The small town nestled in bush north of Melbourne was one of the first places hit by the monstrous fires that roared across Victoria at the weekend. At least four people died in Wandong and many homes were reduced to charred hulks. Yesterday, the sickly-sweet smell of smoke hung in the air.

As the death toll from Australia's worst bushfires rose to 181, police were closing in on arsonists suspected of starting some of the blazes. They believe they know the identity of a man allegedly responsible for one of the biggest fires, and may release a photofit in coming days.

For Mrs Kovacic and her husband, Drago, such developments are academic. All that registers is the scale of their loss. The elderly couple, originally from Croatia, had built a sizeable house in Wandong, planting 200 fruit trees. They kept chickens. All that remains of their orchard is twisted black stumps. The chickens are gone.

After fleeing their home just in time, the couple returned to find it obliterated. "This was their whole life, their dream, everything they'd worked for," said their son, Vlado Kovacic. Drago, a neat man of 74, tapped his breast with his fist. "It hurts me here," he said. "My heart is breaking."

Down the road is a chaotic mess of rubble and broken glass, the remains of a once handsome dwelling. Inside, there is little to be seen: a fridge, television and sofa all lie burnt and smashed in the wreckage. The garden is littered with broken stone urns and angels; the fishpond is ankle-deep in ash. A garage door flaps uselessly on its hinges.

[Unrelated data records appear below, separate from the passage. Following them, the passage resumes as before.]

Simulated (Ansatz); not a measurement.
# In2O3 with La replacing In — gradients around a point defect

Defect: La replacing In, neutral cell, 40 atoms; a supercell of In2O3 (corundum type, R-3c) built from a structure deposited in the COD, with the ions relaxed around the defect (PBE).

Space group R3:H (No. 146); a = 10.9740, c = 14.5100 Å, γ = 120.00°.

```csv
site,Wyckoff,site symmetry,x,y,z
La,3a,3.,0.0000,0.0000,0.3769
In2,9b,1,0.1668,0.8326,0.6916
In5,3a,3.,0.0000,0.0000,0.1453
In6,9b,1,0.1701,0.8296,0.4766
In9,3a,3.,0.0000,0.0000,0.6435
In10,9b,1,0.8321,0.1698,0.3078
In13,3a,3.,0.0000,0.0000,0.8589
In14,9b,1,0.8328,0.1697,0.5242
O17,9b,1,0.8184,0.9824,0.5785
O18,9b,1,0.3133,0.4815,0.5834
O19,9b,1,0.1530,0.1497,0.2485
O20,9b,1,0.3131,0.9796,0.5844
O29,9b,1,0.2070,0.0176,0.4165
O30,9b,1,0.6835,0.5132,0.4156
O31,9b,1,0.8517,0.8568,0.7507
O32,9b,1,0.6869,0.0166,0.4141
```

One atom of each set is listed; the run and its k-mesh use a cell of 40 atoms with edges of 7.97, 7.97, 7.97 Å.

There are similar scenes in communities all over the disaster zone, which comprises 20 or so hamlets and townships dotted across a broad arc of forested and agricultural land. And everywhere there is evidence of the fury of the firestorm. The cinder-black landscape still smoulders in patches. The remains of kangaroos, incinerated in mid-escape, lay across the north-south highway. Metal road signs have become blobs on the pavement.

In the town of Whittlesea, where an emergency relief centre has been set up, bushfire victims exchange tales of survival and bereavement. As volunteers serve up continous cups of tea, the locals cling to each other and weep. Their minds are filled with images they wish they had never seen.

Roger Cook calls himself a working-class boy from Portsmouth. He has lived in Kinglake West, in the Upper Yarra Valley, for 20 years. His street, Pine Ridge Road, borders a national park. "That's what we love about it," he said. "You're in a little suburban street, but you've got lyre birds and wombats and beautiful bushland." There were 47 houses on Pine Ridge Road, and fire destroyed them all. Dozens of lives were lost in the Kinglake area. Mr Cook believes 21 people died in his street. He counts them off on his fingers. "There's a single mother with two kids, there's an old lady, there's a family with two young kids."

His own family left just in time. "A few more minutes, and we'd have been trapped," he said. Three men he knows stayed until houses around them were virtually exploding. By that time, their four-wheel drive was on fire, and their other car was so hot that the gearstick was melting. "One bloke had to sit in another's lap because the seats were melting, but they managed to drive it," said Mr Cook. "They were probably the last ones alive in the town. They said they heard screaming as they left."

Inside the volunteer fire service headquarters in Whittlesea, an exhausted John Holmes was gulping down dinner after a 12-hour shift. He had spent the day in Kinglake, which he called "Armageddon". "Everything there is grey and black," he said. "If it's still standing, it's black; if it's not, it's ash."

One of the most haunting sights, he recalled, was cattle that had been burnt as they sat in the fields. The inferno had roared through so swiftly, they had not even had time to get up. Another firefighter, David Tree, had rescued a koala he saw moving gingerly on scorched paws across the burnt countryside.

It stopped when it noticed him following, and he called out to his colleagues for water. "I unscrewed the bottle, tipped it up on his lips and he just took it naturally," Mr Tree said. "He kept reaching for the bottle, almost like a baby."